2. Our national presence

How should a national real estate body come together to best benefit the industry?

  • New national body
    A new national body is needed. The current model is outdated and requires a complete overhaul, so that the best people in the profession from across the country are representing national interests.
     
  • Operational benefits and savings
    REIs across the nation have so much in common; the similarities are far greater than the differences. There are clear operational benefits and savings that would flow from bringing the REIs together on a national basis. This approach would see each state enjoying operational and commercial economies.
     
  • Evolution, rather than revolution
    A pathway was identified whereby two or three state REIs could begin working together on a more limited basis, establishing a solid foundation for future expansion across the balance of the states. It will be a journey of small steps; starting slowly, areas of commonality would be identified one by one rather than going for a ‘big bang’ approach.
     
  • National lobbying voice
    A much stronger lobbying voice on the national stage is required. Employment of a national lobbyist, funded by the state REIs, could achieve this while still allowing each state to address issues that are particular to their local environment.

 

3. Lifting education standards

How can entry-level and ongoing industry education be better aligned to workplace requirements?
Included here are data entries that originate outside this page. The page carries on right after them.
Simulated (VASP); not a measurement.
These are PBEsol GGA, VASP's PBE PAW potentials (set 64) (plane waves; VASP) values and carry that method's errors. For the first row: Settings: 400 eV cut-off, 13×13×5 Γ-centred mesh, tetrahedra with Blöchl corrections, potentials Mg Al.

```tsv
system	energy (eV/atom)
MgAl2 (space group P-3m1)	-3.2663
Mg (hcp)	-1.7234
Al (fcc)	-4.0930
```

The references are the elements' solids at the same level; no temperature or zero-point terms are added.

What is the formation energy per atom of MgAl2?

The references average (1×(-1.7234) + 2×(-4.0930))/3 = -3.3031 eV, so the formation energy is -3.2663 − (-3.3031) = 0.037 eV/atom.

  • Raise entry-level education standards
    The professionalism of the industry is dependent upon improving education and training standards, with particular emphasis on the requirements for entering the industry. Agents are dealing with their client’s biggest asset and as such need to be equipped with the skills, knowledge and experience to deliver an appropriate level of service. Therefore, entry-level education standards need to improved.
     
  • Experience requirement for Real Estate Licence 
    Many of today’s most successful agents gained their qualification via an apprenticeship-style model and there is merit in returning to a similar system; requiring entrants to the profession to “do their time” in order to gain experience before being eligible to hold a Real Estate Licence.
     
  • Improve Continuing Professional Development
    CPD courses need to be more relevant and beneficial, and the regime needs to be better policed by the regulator. 
     
  • Improve Recognition of Prior Learning
    In some instances it is far too easy to obtain RPL. As with CPD, the regime needs to be better policed by the regulator in order to ensure that those obtaining their Real Estate Licence actually have the appropriate skills, knowledge and experience.
     
  • Core learning plus specialist streams
    At present all agents complete the same units of competency in order to obtain a Real Estate Licence. More beneficial would be a model whereby all agents complete a core series of units and then choose a specialist stream; e.g. in order to specialise in property management, a series of property management specific units of competency would be completed on top of the core units.
     
  • Put national licensing back on the agenda
    While the national licensing model recently proposed was grossly inadequate, there is much merit in a national licensing regime providing it meets the needs of both agents and consumers.
 
4. Regulatory challenges

How should NSW Fair Trading address the key regulatory challenges facing the industry?

  • Political party
    There was support for the concept of forming a property focused political party. Bringing together relevant industry bodies, the party would be focused on overhauling the property and business related taxes that currently inhibit property investment, as well as creating the opportunity for real estate industry reforms to receive the attention they need and deserve. 
     
  • Partial self-regulation
    A more cooperative relationship with government, rather than the adversarial one that currently exists, is a must. This could be achieved under a partial self-regulation model where REINSW would take a greater role in helping agents understand what their obligations are and how to comply with them, rather than NSW Fair Trading attempting to regulate the industry at the point of service delivery.
     
  • More attention and respect
    The property industry is one of the biggest revenue generators for the NSW Government and it is simply not accorded the attention it needs and deserves. NSW Fair Trading is prepared to police the industry at the point of service delivery, but they are not in the business of developing agency practice. Moving the real estate sector to another department (such as NSW Land & Property Information) should be considered in conjunction with a partial self-regulation model.

 

5. Payroll tax and the contractor dilemma

What are the unknowns that need to be clarified by the NSW Office of State Revenue? 

  • More clarity
    The NSW Office of State Revenue needs to provide clarity around the issue of contractors and employees, and when payroll tax is applicable; the rules regarding payroll tax need to be black and white. For far too long, the property industry has been operating in a very grey space, and it is time for the NSW Government to give us a commitment to providing guidance on the issue.
     
  • Amnesty period
    By granting an amnesty period, the government could work hand in hand with the industry to rectify any current non-compliance; business owners could come forward without fear of penalty.

 

6. The role of property managers

Where do risk and responsibility start and finish?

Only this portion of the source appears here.